Spla Soldiers Near Juba April
Sudan People's Liberation Movement in Opposition (SPLM-IO)

South Sudanese much-awaited Transitional Unity Government (TGoNU) will be formed in May, amid doubts by the opposition who cite delays in unifying the army and determining number of states and boundaries.

Michael Makuei Lueth, minister of information, told Xinhua on Wednesday that the TGoNU will be formed despite delays by the warring parties to agree on cantonment, unifying of their forces, and number of states and boundaries. “Even if the unification of forces have not been completed by May, the TGoNU will just go on,” he said in Juba. He said failure to agree with the opposition groups on exact figures of their forces has caused delays in setting up of cantonment sites. “They (cantonment sites) have not been established for various reasons, including failure of the opposition to give the government exact figures of their forces. The figures which they gave us are not correct,” said Makuei.

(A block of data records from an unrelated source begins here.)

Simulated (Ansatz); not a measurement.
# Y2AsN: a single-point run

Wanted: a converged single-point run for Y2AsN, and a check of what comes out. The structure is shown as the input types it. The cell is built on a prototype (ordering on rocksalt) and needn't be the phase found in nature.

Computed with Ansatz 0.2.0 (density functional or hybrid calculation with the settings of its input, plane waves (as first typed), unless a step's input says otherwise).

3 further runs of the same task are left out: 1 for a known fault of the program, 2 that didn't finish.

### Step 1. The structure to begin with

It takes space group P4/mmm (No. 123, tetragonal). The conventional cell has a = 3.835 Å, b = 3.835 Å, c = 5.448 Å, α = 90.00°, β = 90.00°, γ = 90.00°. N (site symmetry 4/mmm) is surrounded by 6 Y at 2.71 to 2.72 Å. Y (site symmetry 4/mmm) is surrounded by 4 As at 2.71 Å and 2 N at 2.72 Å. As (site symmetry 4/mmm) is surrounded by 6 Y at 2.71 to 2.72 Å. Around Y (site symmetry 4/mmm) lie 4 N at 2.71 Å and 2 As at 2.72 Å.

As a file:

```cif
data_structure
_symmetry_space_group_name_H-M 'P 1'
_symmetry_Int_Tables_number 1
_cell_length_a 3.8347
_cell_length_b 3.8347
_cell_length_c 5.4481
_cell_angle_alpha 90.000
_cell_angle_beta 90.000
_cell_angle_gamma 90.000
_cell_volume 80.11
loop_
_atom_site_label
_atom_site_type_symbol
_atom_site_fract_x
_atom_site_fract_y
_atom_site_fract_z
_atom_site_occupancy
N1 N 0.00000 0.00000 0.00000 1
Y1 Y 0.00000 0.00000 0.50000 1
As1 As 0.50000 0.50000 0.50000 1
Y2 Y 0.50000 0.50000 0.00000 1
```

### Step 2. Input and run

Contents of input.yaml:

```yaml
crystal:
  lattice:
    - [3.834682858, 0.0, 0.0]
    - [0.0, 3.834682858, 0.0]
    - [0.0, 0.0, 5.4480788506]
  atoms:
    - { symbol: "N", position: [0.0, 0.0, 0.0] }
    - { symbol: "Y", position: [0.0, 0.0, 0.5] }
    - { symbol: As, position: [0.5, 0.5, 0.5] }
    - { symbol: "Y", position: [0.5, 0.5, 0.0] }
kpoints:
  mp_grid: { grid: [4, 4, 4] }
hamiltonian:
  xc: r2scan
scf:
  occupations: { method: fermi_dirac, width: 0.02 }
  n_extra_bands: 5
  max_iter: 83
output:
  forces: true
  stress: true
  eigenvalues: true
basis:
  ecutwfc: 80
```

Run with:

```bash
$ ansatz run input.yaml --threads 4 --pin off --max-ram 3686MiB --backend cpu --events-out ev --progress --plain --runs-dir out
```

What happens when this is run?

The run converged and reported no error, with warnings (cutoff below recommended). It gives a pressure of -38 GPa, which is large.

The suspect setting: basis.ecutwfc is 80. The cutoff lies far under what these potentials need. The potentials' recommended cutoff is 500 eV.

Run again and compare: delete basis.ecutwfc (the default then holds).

Manawa Peter Gatkuoth, deputy chairperson of information of the main rebel group, the Sudan People’s Liberation Movement-In-Opposition (SPLM-IO), recently said the TGoNU may not be formed in May when the pre-transitional period ends, citing delays in setting up of cantonment sites, training and deployment of the unified forces. Gatkuoth also added that it was not viable to form the unity government, without allowing the recently established International Boundaries Commission (IBC) to first determine the number of states and boundaries. But Makuei disclosed that lack of funds have delayed implementation of the transitional security arrangements which include screening of the forces before they are integrated into the national army. “The soldiers should have been by now deployed to their respective units,” he said.

President Salva Kiir and his former deputy Riek Machar signed the revitalized peace agreement mediated by regional leaders in late September in 2018 in the Ethiopian capital, Addis Ababa to end five years of conflict. South Sudan descended into civil war in late 2013, and the conflict has created one of the fastest growing refugee crises in the world.The UN estimates that about four million South Sudanese have been displaced internally and externally.